The Warwick School Department and city of Warwick continue to be at odds regarding the means to solve budgetary deficits for the fiscal year that officially ended on June 30 and the one that began on Monday.
Worse, the two sides appear to not be on the same page following a press release that was sent out and co-signed by Superintendent Philip Thornton and School Committee Chairwoman Karen Bachus on Monday afternoon.
“The School Committee has been advised by the Mayor that the City will no longer participate in mediation over the 2018-2019 School Year budget, nor will he entertain any mediation for the 2019-2020 budget other than sports and clubs,” the release reads.
However, Solomon said during a phone interview on Monday that this was wholly inaccurate, even “disingenuous.”
Solomon said he was contacted by Bachus on Friday but was unable to respond as he was at dinner. He said he planned on responding to her following his return from attending a funeral on Monday. However, when he returned to his office, he found the release on his desk – and much to his surprise it indicated he had cut off the possibility of mediation for the year going forward.
“The last I heard was the attorneys are going back and forth to select a mediator,” he said. “I don’t know where that [statement in the release] originated from, but it's grossly inaccurate.”

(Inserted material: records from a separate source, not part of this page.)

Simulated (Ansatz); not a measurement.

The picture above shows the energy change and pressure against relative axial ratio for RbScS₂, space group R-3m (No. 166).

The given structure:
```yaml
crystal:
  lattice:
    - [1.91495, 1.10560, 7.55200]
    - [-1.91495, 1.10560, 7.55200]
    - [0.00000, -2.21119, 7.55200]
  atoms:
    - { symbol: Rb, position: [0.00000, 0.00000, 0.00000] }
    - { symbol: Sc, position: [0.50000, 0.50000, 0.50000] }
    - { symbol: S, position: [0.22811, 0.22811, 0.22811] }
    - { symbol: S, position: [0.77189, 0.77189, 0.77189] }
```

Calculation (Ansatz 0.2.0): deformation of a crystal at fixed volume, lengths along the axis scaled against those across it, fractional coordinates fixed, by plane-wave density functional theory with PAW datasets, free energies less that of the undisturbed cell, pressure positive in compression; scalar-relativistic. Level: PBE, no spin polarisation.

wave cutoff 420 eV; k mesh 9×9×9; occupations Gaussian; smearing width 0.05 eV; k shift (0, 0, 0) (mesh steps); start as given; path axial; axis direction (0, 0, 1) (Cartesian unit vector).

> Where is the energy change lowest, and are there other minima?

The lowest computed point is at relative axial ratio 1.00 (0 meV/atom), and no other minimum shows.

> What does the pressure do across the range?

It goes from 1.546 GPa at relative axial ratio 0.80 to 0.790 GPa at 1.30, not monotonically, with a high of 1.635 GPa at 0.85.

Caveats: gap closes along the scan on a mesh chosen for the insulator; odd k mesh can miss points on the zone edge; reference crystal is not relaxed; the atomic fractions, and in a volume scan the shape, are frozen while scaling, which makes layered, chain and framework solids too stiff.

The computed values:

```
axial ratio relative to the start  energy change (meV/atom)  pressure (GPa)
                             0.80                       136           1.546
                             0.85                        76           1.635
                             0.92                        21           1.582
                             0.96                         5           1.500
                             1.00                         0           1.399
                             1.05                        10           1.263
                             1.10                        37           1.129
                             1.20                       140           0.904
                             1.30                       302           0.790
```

Nevertheless, the release from the schools states the mayor’s “position” would require the School Committee to illegally withdraw $4 million from its private pension fund to cover the approximately $4 million deficit for FY19, which it has been directly advised not to do by a tax attorney. That opinion was further parroted by Auditor General Dennis Hoyle in a letter to both sides sent out in June.
The release states that “such a withdrawing is illegal and would result in full re-payment of the monies, plus interest and penalties.” The aforementioned opinion from an attorney consulted with by the School Committee concluded that a withdraw from the pension fund “cannot be made without incurring ‘financial penalty or adverse tax consequences’” in violation of the federal Internal Revenue Code of 1986.
As he has in the past, Solomon disagrees with the notion that withdrawing from the pension fund would be illegal. That approach was reached through mediation that commenced last year and concluded this spring, but since the mediation award was written, the schools have maintained that they did not agree to the terms as portrayed by the city and by mediator Vincent Ragosta.
“There is nothing illegal in his [Ragosta’s] conclusion,” he said. “There may be penalties the school department wasn’t aware of that may be short term, long term, or there may be none. They indicated that they did that in the past, but there is nothing illegal.”
Thornton said the school department would be listening to the advice of the tax attorney, and school officials have been provided no feasible alternative from the city on how to handle the lingering $4 million deficit.
“The mayor’s office has not given us any legal foundation on how we could do this,” he said.
Solomon said the FY19 deficit was “yesterday’s news” and that he was focused on dealing with the budget going forward – a budget that has seen $7.7 million in cuts, which has resulted in all sports and after school activities getting chopped.
Not only that, the release notes, but also all money for textbooks; all teaching assistants for grades one and two; a reduction of custodial hours by 12 percent; all middle and high school assistance counselors; four maintenance positions; 90 percent of the technology hardware budget; and all professional development and workshops for teachers.
“These cuts are devastating to the district and the community,” the release states. “We implore the Mayor to come to the table to discuss the budget for both 2018-2019 and 2019-2020 for the benefit of the students, employees and all Warwick constituents.”
Solomon reiterated on Monday the city was committed to saving school sports through either a budget allotment or by taking over some services. The mayor’s office sent out a release in response to the school department’s on Monday afternoon as well.
“As we prepare to mediate the FY19-FY20 budget, my priorities will continue to be that of the schoolchildren, and the sports and extracurricular activities that they deserve,” it reads. “I will not allow the emotions of our students, parents, faculty or staff to be used as pawns as these discussions proceed.”
However, this stance is what Thornton said he takes issue with, believing that Solomon is “narrowing the scope” of negotiations for the current fiscal year as being restricted to only after school sports and activities, when there is much more at stake than only those items. For context, school sports encompasses about $1.36 million of the overall $7.7 million in cuts made in June.
“We can’t limit the scope of the conversation to just sports and clubs,” Thornton said. “While those two items are important, educational items certainly need to be a part of the conversation as well.”
Solomon said on Monday that he was still committed to finding a solution through mediation – saying it should be called “Mediation II.”
“Let’s select a mediator and go forward with Mediation II for the benefit of the schools and students and everyone involved,” he said.